Teriyaki Chicken and Vegetables (Serves 4)
• 1 tablespoon olive oil
• 1 ½ pounds of boneless chicken thigh, chopped
• 8 ounces broccoli florets
• 2 cloves garlic, minced
• 3 large carrots, sliced
• Chili flakes, to taste (optional)
• 2 tablespoons ginger, minced
• 1/3 cup of soy sauce
• 1/3 cup of water
• 4 tablespoons corn starch
• ¼ cup of honey
1. In a small saucepan over medium-low heat, mix all the ingredients for the teriyaki sauce. Stir occasionally, for about 5 minutes, until the sauce has thickened. Set aside.
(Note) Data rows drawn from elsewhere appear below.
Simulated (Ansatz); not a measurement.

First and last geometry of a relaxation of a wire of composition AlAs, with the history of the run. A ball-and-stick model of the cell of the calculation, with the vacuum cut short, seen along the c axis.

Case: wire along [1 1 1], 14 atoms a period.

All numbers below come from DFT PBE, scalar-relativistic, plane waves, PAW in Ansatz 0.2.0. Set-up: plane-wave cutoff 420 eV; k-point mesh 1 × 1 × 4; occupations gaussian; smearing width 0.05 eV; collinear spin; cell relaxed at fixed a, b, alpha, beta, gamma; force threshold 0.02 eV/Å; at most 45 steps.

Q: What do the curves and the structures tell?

2. Heat a large sauté pan over medium-high heat. Add the olive oil, then add the chicken in a single layer. Let it cook undisturbed for about 3 minutes, or until browned, then flip and cook on the other side until browned.
3. Add the garlic, carrots, teriyaki sauce, and let it simmer for 5 minutes.
4. While the chicken is cooking, steam the broccoli.
5. Add the broccoli to the cooked chicken and sauce. Sprinkle with chili flakes (if using), and toss to mix.
6. Serve on a bed of rice or udon noodles.